Example: You’re in a restaurant and ask for more water and the server says, “no problem.”
Of course it’s no problem. That’s what they’re paid to do.
I think it is a condescending phrase. It is a grumpy reply. It is not a happy rejoinder.
At one of the best burger joints in the Quad-Cities, I politely told a server that my ketchup bottle was empty. She said, “No problem,” as if it could possibly be.
So many times, there is an inflection in the voice, a silent sighing, “It’s an extra thing for me to do, but it’s no problem.”
I called an auto dealership with a request for an individual. Instead of saying, “I’ll connect you,” the operator said, “no problem.” Again, what was the problem?
During an idling moment, I was talking this over with Mike Whalen, the Quad-City entrepreneur, restaurateur, etc. He doesn’t like the retort, “no problem.”
“It’s like a compliance to answer, ‘no problem’, to a simple request,” says Whalen. He agrees that when you ask for more iced tea, the server should simply say, “All right,” or “Yes.”
I expect this complaint to go nowhere. It will join, “What can I bring you guys?” to a table of only women. That “guys” business is here to stay, and I shall bring it up no more.
A big, broad village
Sometimes I like to reduce the sprawl of the Quad-Cities into an intimate, personable, village, like the night that Don and Barbara Pearson of Coal Valley were without power, along with so many thousands of others. At the Fortune Garden in Bettendorf, they were telling the hostess how they were tired and hungry. Someone overheard. When they went to the counter to pay, that someone had picked up their check. Another example of “pay it forward.”
HANG IT UP: Jeffrey Huss, Davenport tells, about a 9-year-old named Elaine Massey being given a free solar clothes dryer during an Earth Fair with the entreaty, “Dry your clothes without electricity.” The kit included a rope and wooden clips, but no instructions. So, Elaine’s grandmother set up the apparatus and told the youngster: “In the old days, we used to call these contraptions clotheslines.”
THE REMINISINCE of long lost downtown grocery stores reminds Leonard Geifman, Bettendorf, of the days he spent working with his grandfather, George, in his store across the street from what is now the Adler. George was one of those grocers who not only owned the store, but stacked shelves and trimmed the bottoms off aging heads of lettuce so they would look fresh and new. “I put together telephone orders and personally delivered them to customers who had apartments in the Blackhawk Hotel, the Mississippi Hotel, the St. James and the old Vale Apartments,” says Leonard.

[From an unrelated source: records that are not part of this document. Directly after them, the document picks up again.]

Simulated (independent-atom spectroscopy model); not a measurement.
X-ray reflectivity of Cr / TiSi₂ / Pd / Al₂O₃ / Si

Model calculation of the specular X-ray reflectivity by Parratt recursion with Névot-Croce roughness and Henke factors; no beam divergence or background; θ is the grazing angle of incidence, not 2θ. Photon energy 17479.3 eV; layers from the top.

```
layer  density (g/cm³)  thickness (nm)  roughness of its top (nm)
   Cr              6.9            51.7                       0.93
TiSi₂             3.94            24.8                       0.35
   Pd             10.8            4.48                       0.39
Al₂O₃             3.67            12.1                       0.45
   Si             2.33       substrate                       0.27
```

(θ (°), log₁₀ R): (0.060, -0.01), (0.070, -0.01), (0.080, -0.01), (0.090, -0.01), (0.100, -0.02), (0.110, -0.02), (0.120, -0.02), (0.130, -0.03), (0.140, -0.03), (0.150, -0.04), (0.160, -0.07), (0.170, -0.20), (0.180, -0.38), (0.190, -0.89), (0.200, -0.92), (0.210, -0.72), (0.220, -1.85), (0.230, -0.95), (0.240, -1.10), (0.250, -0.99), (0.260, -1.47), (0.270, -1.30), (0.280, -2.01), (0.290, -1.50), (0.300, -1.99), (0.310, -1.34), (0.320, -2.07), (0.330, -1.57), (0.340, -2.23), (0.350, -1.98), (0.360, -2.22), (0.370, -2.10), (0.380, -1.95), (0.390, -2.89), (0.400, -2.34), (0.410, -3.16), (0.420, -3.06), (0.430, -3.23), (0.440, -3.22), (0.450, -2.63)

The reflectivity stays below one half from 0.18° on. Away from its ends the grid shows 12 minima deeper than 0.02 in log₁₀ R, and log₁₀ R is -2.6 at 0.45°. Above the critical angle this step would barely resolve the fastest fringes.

“THE stories about your dog, Polly, and her death, brings tears to my eyes,” says Margie Chalus. “I love that you have Polly’s collar hanging by your back door. Our 18-year-old dog, Charlie, is no longer with us. Charlie’s collar hangs by our back door, too.”
FRONT PORCHES reminds Don Schoenie of the old family porch, and a funny little tale. “One time, a cousin named Reuben visited us. My mother made lemonade as we sat on the porch. In her nervousness to be a good hostess, she said, ‘Would you like some reubenade, Lemon?’ Reuben didn’t hear well and happily accepted.”